The idea of corporate social responsibility (CSR) has become extremely popular among scholars, business administrators, and executives.
CSR has been studied over the years with a special emphasis on the benefits it does generate in the company’s financial performance. Many authors who have addressed the relationship between CSR and financial performance have come to different conclusions.
Firstly, the term of CSR refers to certain obligations of firms to pursue or make decisions that are desirable to the interests and values of society. It includes different responsibilities towards the community, environment, customers, and suppliers as well as social contribution and corporate environmental ethics.
Researchers have examined how firms involved in CSR activities engage the broader group of stakeholders. They found that customers are willing to pay a premium price if the firm is involved in positive social performance.
Similarly, investors are more inclined to invest in firms that pursue CSR. Findings also show that employees demonstrate a stronger commitment to a firm that has a good public image.
Corporate reputation plays a big role as CSR activities must target and be visible to a broader audience (society, employees, customers, environmentalists etc). Customers are more attracted to organizations with values and norms they deem essential.
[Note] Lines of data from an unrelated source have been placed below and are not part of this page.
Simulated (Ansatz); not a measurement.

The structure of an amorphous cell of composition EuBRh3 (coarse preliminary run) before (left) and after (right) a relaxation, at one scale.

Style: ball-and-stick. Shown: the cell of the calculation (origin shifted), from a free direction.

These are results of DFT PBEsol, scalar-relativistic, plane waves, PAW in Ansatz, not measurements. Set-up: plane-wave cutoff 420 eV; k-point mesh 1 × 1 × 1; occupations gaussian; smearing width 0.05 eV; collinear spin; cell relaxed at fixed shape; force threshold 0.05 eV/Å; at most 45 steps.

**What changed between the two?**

In this article, our main focus is related to the growing concern of companies with the environmental and social issues, since there is a greater understanding that being socially responsible increases their reputation and image, thus generating short-, medium-, and long-term benefits. In addition, most studies on the relation between CSR and finance performance focus on a single industry or country.
The effect of corporate social responsibility (CSR) on financial performance is becoming increasingly important to a broad range of corporate stakeholders, such as investors and strategic managers. A number of different methodological approaches have been developed in order to assess the CSR performance, such as content analysis of annual CSR disclosure, single- and multiple-issue CSR indicators and reputation indices.
Therefore, the main objective of this chapter is to analyze whether companies that pursue CSR-based policies have a higher level of financial performance compared to those that do not in an international sample.
Results suggest that companies pursuing CSR-based policies have, on average, higher financial performance than those that do not. In the same way, during the period of financial crisis, companies pursuing CSR-based policies are found to have outperformed other companies.
Each company goes through a rigorous review at least annually and they are:
ENVIRONMENT
The environmental factor is concerned with a company’s effort to change the threat of
climate change, depletion of resources, hazardous waste, nuclear energy, pollution prevention,
and recycling. To be sustainable companies have to make the initiative to minimize the
environmental footprint of their operations.
An example of a company with an environmental sustainability focus is eBay. EBay makes it possible for people to exchange and reuse products. It could be seen as a form of recycling. It helps reduce the number of products that end up in the trash. Also, the company focuses on green supply chain management. It partners up with the United States Postal Service (USPS) to create a co-branded line of environmentally friendly Priority Mail packaging. The company is continually keeping a focus on environmental sustainability.
SOCIAL
A company’s attractiveness as an investment is also dependent on the social factor of
labor/hiring practices, reputational issues, diversity, human rights, consumer protection, animal
welfare, etc. A company has to make a conscious effort to better the community. Companies can
accomplish that by making a contribution or donating a percentage of revenues to community
projects. These types of initiatives can help bring the community together. Companies could also
partner up with non-profit organizations to help battle an issue. An example of social initiative
is TOMS’ one for one. The goal of this initiative is to improve lives. With every product
purchase, the company helps a person in need. The company helps provide shoes, sight, water,
safe birth, and bullying prevention services to people in need. The company partners with
nonprofit humanitarian organizations to provide services.
Companies who value human right have initiatives that is made to keep communication
between employees, customers, and mangers transparent. Those companies go out of their way
to make sure that right such as privacy and fairness is not infringed upon. It is important for a
company to have good relations with its employees. Ways to help facilitate that include having
good union relations, strong health programs, and strong benefit programs. Diversity initiatives
include ways to broaden the gender and race populations of the company.
GOVERNANCE
Corporate governance covers the area of exploration into the rights and duties of the
management of a company which includes its board, shareholders, and other stakeholders. The
management of a company is required to be transparent and trustworthy with its practices.
Governance is an important part of CSR because it relates to providing comprehensive and
excellent CSR reports. For stakeholders to know about a company’s CSR initiatives it
needs to be reported. If it is not reported for the public to see then it might not affect
financial performance. Because of this, appropriate governance in CSR reporting is an essential
part of an effective CSR program.
Finally, it can be concluded that the relationship between CSR and firm performance is more complicated than the results of many previous studies indicate.